After the North renounced the subsequent Agreed Framework, negotiated by former US president Bill Clinton’s administration in 2003, it expelled IAEA inspectors and withdrew from the Nuclear Non-Proliferation Treaty. It has since detonated three nuclear devices and conducted a variety of missile tests.
During those two decades, US and Chinese officials frequently discussed North Korea’s behavior, both privately and in public meetings. The Chinese consistently said that they did not want North Korea to develop nuclear weapons, but claimed that they had limited influence over the regime, despite being its major supplier of food and fuel.
The result was always a somewhat scripted exchange in which China and the US would accomplish little more than professing denuclearization as a goal they both shared.
China was sincere in expressing its desire for a non-nuclear Korean Peninsula, but the nuclear issue was not its primary concern. It also sought to prevent the collapse of the North Korean regime and the resulting potential for chaos on its border — not only flows of refugees, but also the possibility that South Korean or US troops could move into the North.
Torn between its two objectives, China placed a higher priority on preserving the Kim family dynasty. That choice gave rise to a seeming paradox: North Korea gained surprisingly powerful influence over China.
North Korea has “the power of weakness.” In certain bargaining situations, weakness and the threat of collapse can be a source of power.
To take an example from the financial world, if you owe a bank US$1,000, the bank has power over you; but if you owe the bank US$1 billion, you may have considerable bargaining power over the bank. China is, in this sense, North Korea’s over-exposed banker.
As a result, China has tried to persuade North Korea to follow its market-oriented example, but, with the regime of North Korean leader Kim Jong-un terrified that economic liberalization would eventually provoke demands for greater political freedom, China’s influence over the regime is limited.
As a Chinese official once told me in an unguarded moment, “North Korea has hijacked our foreign policy.”
North Korea has amplified its power by playing its weak hand audaciously. The North’s leaders know that superior South Korean and US military forces would win a full-scale military conflict. And yet, with 15,000 artillery tubes in the Demilitarized Zone, just 48km north of Seoul, they also know that they could wreak havoc on South Korea’s economy, whereas the North has relatively less to lose.

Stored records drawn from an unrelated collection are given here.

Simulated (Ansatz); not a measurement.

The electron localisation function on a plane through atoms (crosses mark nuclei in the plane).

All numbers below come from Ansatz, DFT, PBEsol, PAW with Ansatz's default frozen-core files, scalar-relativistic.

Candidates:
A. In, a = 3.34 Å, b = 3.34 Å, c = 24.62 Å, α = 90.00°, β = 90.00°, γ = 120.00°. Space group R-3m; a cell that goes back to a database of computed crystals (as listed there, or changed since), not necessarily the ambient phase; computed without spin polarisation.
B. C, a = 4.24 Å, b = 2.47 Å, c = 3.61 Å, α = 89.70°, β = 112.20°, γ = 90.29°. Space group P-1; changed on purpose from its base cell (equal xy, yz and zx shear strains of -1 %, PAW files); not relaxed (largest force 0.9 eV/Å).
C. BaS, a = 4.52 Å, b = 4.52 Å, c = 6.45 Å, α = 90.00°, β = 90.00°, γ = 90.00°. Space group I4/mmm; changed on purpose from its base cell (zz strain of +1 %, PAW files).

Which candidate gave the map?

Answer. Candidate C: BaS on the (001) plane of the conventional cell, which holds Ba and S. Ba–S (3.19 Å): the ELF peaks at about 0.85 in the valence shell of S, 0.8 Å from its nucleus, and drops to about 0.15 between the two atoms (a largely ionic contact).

North Korea has long been adept at flaunting its willingness to take risks, provoking a crisis in 2010 by sinking a South Korean naval vessel and shelling a South Korean island. This spring, it conducted a nuclear test and a series of missile tests, accompanied by a stream of bellicose rhetoric.
Now it appears that China is beginning to lose patience. It has less confidence in the North’s inexperienced new ruler, Kim Jong-un, than it had in his father, Kim Jong-il. Chinese leaders are also beginning to recognize the risks that North Korea is imposing on China.